Resources & Insights

Is the Soft Surety Bond Market About to Harden?

January 26, 2017

Total U.S. construction starts this year are expected to grow 5 percent to $713 billion, according to the latest Dodge Construction forecast.

surety bonds
CCIG’s Tom Patton.

That’s far slower than the 11 percent increase seen in 2015 and yet much healthier than Dodge’s revised 1 percent estimate for 2016.

This suggests a few things. For starters, we’ll see more job growth in the sector in coming months. It also hints at more state and local bond measures that pay for highway and other big public works projects, something the new president has advocated. And, finally, it’s a clear sign that any contractor thinking about boosting their bonding capacity should get moving now.

In fact, we may be at the peak of a soft surety market at the moment.

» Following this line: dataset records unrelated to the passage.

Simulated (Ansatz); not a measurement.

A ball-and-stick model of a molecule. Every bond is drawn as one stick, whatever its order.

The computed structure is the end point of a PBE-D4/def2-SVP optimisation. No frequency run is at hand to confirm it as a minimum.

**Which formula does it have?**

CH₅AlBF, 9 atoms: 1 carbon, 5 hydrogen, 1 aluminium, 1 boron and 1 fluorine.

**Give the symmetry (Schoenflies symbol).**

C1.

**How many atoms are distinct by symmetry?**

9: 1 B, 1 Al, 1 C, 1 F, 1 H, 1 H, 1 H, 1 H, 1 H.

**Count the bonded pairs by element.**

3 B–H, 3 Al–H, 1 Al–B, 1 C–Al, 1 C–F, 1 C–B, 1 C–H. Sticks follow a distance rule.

Strong profits, cheap reinsurance and competition in the surety underwriting business have worked to contractors’ advantage over the past few years. But that could be changing and underwriting guidelines could become stricter. In other words, the sooner you act, the better the terms are likely to be.

If you’re a contractor, a surety bond gives you an edge over non-bonded contractors, signaling clearly that your company has the financial wherewithal to tackle a job and fulfill your obligations. This is especially important on public projects where taxpayers’ dollars are at risk.

In deciding whether to issue a bond, the surety will review the contractor’s financial statements, capacity to perform, organizational structure, management, trade references, credit history and banking relationships.

So, what should you do if you’re a construction business owner interested in chasing more and bigger projects?

Your bond limit is largely a reflection of your firm’s working capital, net worth and debt. Simply put, the stronger your balance sheet, the greater your aggregate limit, or dollar value of the work that a surety company feels comfortable bonding.

Here are five steps you can take to get that balance sheet in the best shape possible:

  1. Get aggressive about collecting accounts receivable.
  2. Minimize under-billings by reasonably over-billing contracts.
  3. Defer stockholder withdrawals.
  4. Defer major equipment purchases.
  5. Avoid using your bank line to purchase equipment.

All of the above will help you bolster your liquid assets and present your company in the most favorable light possible. Having the right broker is also important. Most insurance agencies offer bonds as an add-on service but, unfortunately, they’re often not experts in bonding.